FT anxiety, advice appreciated
Non-target, accepted an ER offer at a top-BB after internship. Felt my performance in general was lackluster at best. This was compounded by a poor final presentation that really paled in comparison to the other interns. I built somewhat of a 'virtual' rapport with the team and I believe this is what ultimately enabled me to scrape by and secure an offer.
Since I've returned to college, I can't help but feel a weight on my shoulders. There's a building sense of anxiety around the ever-approaching start date, which I just can't seem to shake. Worried I'm not "quick" enough for the role. Confidence is extremely low at the moment and so I'd really appreciate any advice you could share with me about how best to move forward.

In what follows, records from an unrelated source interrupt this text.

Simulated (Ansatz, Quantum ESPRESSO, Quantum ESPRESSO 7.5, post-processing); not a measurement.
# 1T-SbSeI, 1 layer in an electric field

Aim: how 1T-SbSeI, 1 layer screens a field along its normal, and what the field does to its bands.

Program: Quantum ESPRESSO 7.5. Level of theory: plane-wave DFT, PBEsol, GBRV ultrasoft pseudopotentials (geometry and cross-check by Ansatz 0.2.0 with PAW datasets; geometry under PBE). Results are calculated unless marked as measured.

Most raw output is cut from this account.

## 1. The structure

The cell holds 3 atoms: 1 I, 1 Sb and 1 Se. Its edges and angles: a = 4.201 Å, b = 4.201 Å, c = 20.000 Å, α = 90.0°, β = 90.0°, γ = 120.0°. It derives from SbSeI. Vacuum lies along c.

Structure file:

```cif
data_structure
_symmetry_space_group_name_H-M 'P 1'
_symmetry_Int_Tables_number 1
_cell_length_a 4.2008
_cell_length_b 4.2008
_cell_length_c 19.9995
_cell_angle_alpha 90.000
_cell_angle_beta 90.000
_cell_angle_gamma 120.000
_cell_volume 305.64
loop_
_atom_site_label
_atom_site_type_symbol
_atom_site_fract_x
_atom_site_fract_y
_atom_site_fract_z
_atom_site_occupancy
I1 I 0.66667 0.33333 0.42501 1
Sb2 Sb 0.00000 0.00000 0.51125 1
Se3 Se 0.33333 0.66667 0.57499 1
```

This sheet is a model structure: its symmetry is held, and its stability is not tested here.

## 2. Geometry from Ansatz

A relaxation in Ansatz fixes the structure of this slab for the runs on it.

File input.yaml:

Thanks to everyone on WSO, I wouldn't have been able to initially secure the internship without everyone taking the time to share their experiences on these forums!
Can’t give you any advice from experience, but I would just say that you probably are being hard on yourself compared to how you view others. You would not have gotten the offer if you aren’t someone they think can help the team. Personally, I would just practice every day at things you feel “slow” at, read, and mostly be open to learning from those around you. You got this! Best of luck.
Thanks for the encouraging words!
Find ways to be useful, no matter how low value the task is. And also, just be a likeable person, that helps if your technical skills aren't too sharpened yet.
Then in the meantime, work on your technical skills on the side.
Keep a log of mistakes you make, and make sure you at the very least don't make the same mistakes again.
After 9 months to a year on the job, there are only that many permutations of the tasks in SS ER that you will be fine.
Great advice, thank you. Definitely agree with your point with regards to the task scope in SS ER. Thanks again, really appreciate it!
I wouldn't stress about this. Lots of successful people can recount intern experiences where they underperformed, and often times, recall this is a catalyst which actually helped them succeed in their FT role--myself included.
Maybe you're not as skilled at Excel yet, perhaps building slide decks or writing reports reports isn't something you have as much high-level practice with doing at this point. I certainly didn't in college. With ER, most positions outside of BB's don't even take many candidates right out of undergrad anyways, because they recognize it requires a couple years out of college to really hone these core skill areas.
The best way to shake this anxiety would be to start practicing. Whether you have money now to invest or not, start reading about companies in sectors you're interested in, and develop investment ideas. Build models for your own practice and use. Practice building DCFs and relative comp sets for their peer groups and develop an informed investment thesis on the stock. Read the 10k's and Q's. Reiterating these processes and doing it out of genuine interest for markets and operating models will propel you more long-term than any kid who happens to be able to model and write circles around you at the age of 21.
1) nobody cares if you're from a target or a non-target once you're in the seat. totally irrelevant.
2) the final presentation is a skills test only and doesn't really relate to what you do in the job. It's not a product the bank sells, so it's much less important than how you do on the actual work assigned to you by the team
3) those two things are behind you and even though you didn't feel that strongly about them, they were clearly good enough that you got the offer. Now you can think about them never again for the rest of your life! relax, you did it!
4) being fast is good but doing a good job is dramatically more important. quickly getting out a table with a messed up sum formula that shows a misleading result, or rapidly sending your analyst a problematic table that she has to spend an hour fixing, is much worse than doing the job right the first time. Focus on doing things well and trying not to repeat the same mistakes over and over again, and you will naturally get a lot quicker at the things you do every day while saving your team time from doing things right the first time around.